Maybe I am underestimating the gap in status between the "influential figures" I imagine and the people I actually know.

I see: my friend has 10-15 years of experience in their field, they have enjoyed success and basically got the equivalent of a steady stream of promotions.

I map this onto my big tech/startup experience. I mentally model them as: they are "on top of the pile" of people that still do technical work. Everyone who still has the ability to boss them around, is a manager/institutional politician type figure who wouldn't interfere in such decisions as which journal to publish in.

But probably this mapping is wrong.

Also, I probably have a poor model of what agency and independence looks like in academia. In my big tech world, I have a pretty detailed model in my head of what things I can and can't influence. I don't have this model for academia which is gonna inevitably lead to a lot of "why don't you just".

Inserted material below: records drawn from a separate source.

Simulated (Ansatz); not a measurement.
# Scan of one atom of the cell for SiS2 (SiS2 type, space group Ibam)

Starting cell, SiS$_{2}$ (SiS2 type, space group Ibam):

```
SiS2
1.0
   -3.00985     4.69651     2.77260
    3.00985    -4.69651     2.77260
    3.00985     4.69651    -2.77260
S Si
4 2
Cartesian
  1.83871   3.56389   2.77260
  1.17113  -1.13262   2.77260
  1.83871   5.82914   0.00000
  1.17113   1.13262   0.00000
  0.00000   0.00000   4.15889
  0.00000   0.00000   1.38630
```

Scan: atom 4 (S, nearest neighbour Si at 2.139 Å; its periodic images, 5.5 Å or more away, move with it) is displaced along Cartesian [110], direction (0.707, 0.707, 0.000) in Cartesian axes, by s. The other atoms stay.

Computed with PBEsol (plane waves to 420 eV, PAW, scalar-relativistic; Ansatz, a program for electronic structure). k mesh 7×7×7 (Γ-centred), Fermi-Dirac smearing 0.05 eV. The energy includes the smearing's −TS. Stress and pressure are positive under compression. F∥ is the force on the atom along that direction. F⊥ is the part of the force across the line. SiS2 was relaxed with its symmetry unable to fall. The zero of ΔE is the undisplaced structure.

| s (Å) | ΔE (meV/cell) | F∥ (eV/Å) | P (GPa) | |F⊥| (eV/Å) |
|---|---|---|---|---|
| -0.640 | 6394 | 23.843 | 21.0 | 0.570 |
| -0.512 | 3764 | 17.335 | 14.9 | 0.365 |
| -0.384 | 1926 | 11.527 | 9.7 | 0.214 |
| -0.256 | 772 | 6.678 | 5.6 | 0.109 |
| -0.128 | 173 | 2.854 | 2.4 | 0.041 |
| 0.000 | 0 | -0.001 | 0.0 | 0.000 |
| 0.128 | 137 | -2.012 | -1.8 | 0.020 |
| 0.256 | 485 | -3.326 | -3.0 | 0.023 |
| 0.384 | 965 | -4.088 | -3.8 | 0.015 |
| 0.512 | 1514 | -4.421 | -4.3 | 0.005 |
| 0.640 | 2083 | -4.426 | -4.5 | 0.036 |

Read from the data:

Same thing happens to me when I moan about work to my friends. They say "I thought you were the tech lead, can't you just decree a change?" and I kinda mumble "er yeah but it doesn't really work like that". So here I'm probably doing that in reverse.


Replies

currymjyesterday at 6:32 PM

it has been known to happen.

For example, spearheaded by Knuth, the community effectively abandoned the Journal of Algorithms and replaced with with ACM Transactions on Algorithms.

however it's difficult. a big factor is that professors feel obligated towards their students, who need to get jobs. even if the subfield can shift to everybody publishing in a new journal, non-specialists making hiring decisions may not update for a few years which hurts students in the job market.